A pair of kfuncs for acquiring and releasing skb would look as follows:
__bpf_kfunc struct sk_buff *bpf_skb_acquire(struct sk_buff *skb__ctx_ref)
__bpf_kfunc void bpf_skb_release(struct sk_buff *skb__ctx_ref)
Signed-off-by: Maciej Fijalkowski <maciej.fijalkowski@intel.com>
---
kernel/bpf/verifier.c | 8 ++++++++
1 file changed, 8 insertions(+)
diff --git a/kernel/bpf/verifier.c b/kernel/bpf/verifier.c
index 60938b136365..b16a39d28f8a 100644
--- a/kernel/bpf/verifier.c
+++ b/kernel/bpf/verifier.c
@@ -11303,6 +11303,11 @@ static bool is_kfunc_arg_const_str(const struct btf *btf, const struct btf_param
return btf_param_match_suffix(btf, arg, "__str");
}
+static bool is_kfunc_arg_ctx_ref(const struct btf *btf, const struct btf_param *arg)
+{
+ return btf_param_match_suffix(btf, arg, "__ctx_ref");
+}
+
static bool is_kfunc_arg_scalar_with_name(const struct btf *btf,
const struct btf_param *arg,
const char *name)
@@ -11599,6 +11604,9 @@ get_kfunc_ptr_arg_type(struct bpf_verifier_env *env,
if (meta->func_id == special_kfunc_list[KF_bpf_cast_to_kern_ctx])
return KF_ARG_PTR_TO_CTX;
+ if (is_kfunc_arg_ctx_ref(meta->btf, &args[argno]))

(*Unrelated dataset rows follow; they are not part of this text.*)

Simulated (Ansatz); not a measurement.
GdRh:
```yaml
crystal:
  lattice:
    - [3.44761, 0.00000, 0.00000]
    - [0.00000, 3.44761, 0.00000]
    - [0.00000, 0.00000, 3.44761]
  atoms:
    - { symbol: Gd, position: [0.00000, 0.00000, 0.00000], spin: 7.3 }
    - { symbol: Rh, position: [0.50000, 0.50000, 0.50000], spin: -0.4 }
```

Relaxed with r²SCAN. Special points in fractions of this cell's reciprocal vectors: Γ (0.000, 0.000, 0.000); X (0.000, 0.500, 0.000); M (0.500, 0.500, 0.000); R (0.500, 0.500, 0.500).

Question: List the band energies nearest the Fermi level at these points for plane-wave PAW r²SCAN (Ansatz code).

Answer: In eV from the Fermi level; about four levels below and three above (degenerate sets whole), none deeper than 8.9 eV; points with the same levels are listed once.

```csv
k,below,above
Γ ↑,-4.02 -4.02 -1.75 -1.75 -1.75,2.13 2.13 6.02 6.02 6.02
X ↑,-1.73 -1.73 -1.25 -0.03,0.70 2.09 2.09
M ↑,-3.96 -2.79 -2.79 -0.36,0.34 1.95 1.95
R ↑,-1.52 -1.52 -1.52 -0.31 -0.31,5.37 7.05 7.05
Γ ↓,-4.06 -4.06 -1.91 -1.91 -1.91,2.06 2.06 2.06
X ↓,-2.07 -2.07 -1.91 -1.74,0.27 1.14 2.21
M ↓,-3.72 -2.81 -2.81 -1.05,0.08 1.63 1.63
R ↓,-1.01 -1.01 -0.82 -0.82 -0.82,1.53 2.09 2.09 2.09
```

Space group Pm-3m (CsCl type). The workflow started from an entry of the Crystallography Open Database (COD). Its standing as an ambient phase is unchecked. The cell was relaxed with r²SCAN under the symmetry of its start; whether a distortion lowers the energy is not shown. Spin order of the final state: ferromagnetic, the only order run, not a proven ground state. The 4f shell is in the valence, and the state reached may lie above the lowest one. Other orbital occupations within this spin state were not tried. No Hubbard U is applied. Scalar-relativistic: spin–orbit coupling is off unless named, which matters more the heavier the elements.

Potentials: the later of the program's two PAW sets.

+ return KF_ARG_PTR_TO_BTF_ID;
+
/* In this function, we verify the kfunc's BTF as per the argument type,
* leaving the rest of the verification with respect to the register
* type to our caller. When a set of conditions hold in the BTF type of
--
2.34.1
Then below example progs store the skb on TC tx and retrieve it later on
when TC rx hook is called. This is a ping-pong of packets between veth
pair interfaces. We start with Tx on interface with progs attached and
then receive the packets back. I have stripped the other logic so that we
focus only on kptr storage:
-------------------------------8<-------------------------------
struct sk_buff *bpf_skb_acquire(struct sk_buff *skb) __ksym;
void bpf_skb_release(struct sk_buff *skb) __ksym;
void *bpf_cast_to_kern_ctx(void *) __ksym;
u32 key = 0;
u32 get_key = 0;
struct map_value {
struct sk_buff __kptr * skb;
};
struct {
__uint(type, BPF_MAP_TYPE_ARRAY);
__type(key, int);
__type(value, struct map_value);
__uint(max_entries, 16);
} skb_map SEC(".maps");
SEC("tc") int bpf_tc_ingress(struct __sk_buff *skb)
{
struct map_value *map_entry;
struct sk_buff *tmp = NULL;
map_entry = bpf_map_lookup_elem(&skb_map, &get_key);
if (!map_entry) {
bpf_printk("no entry at get key %d\n", get_key);
return TC_ACT_SHOT;
}
tmp = bpf_kptr_xchg(&map_entry->skb, tmp);
if (!tmp)
return TC_ACT_UNSPEC;
bpf_printk("retrieved skb %p from index %d\n", tmp, get_key);
get_key++;
if (get_key >= 16)
get_key = 0;
bpf_skb_release(tmp);
return TC_ACT_OK;
}
SEC("tc") int bpf_tc_egress(struct __sk_buff *ctx)
{
struct sk_buff *skbk = bpf_cast_to_kern_ctx(ctx);
struct map_value *map_entry;
struct map_value tmp_entry;
struct sk_buff *tmp;
tmp_entry.skb = NULL;
bpf_map_update_elem(&skb_map, &key, &tmp_entry, BPF_ANY);
map_entry = bpf_map_lookup_elem(&skb_map, &key);
if (!map_entry)
return TC_ACT_SHOT;
skbk = bpf_skb_acquire(skbk);
if (!skbk)
return TC_ACT_SHOT;
tmp = bpf_kptr_xchg(&map_entry->skb, skbk);
if (tmp)
bpf_skb_release(tmp);
bpf_printk("stored skb %p at index %d\n", skbk, key);
key++;
if (key >= 16)
key = 0;
return TC_ACT_OK;
}
char LICENSE[] SEC("license") = "GPL";
------------------------------->8-------------------------------
>
> > I tried to simplify the use case that customer has, but I am a bit worried
> > that it might only confuse people more :/ however, here it is:
>
> No. not at all. I suspect the use case has some similarity to the
> net-timestamp patches (https://lore.kernel.org/bpf/20241028110535.82999-1-kerneljasonxing@gmail.com/)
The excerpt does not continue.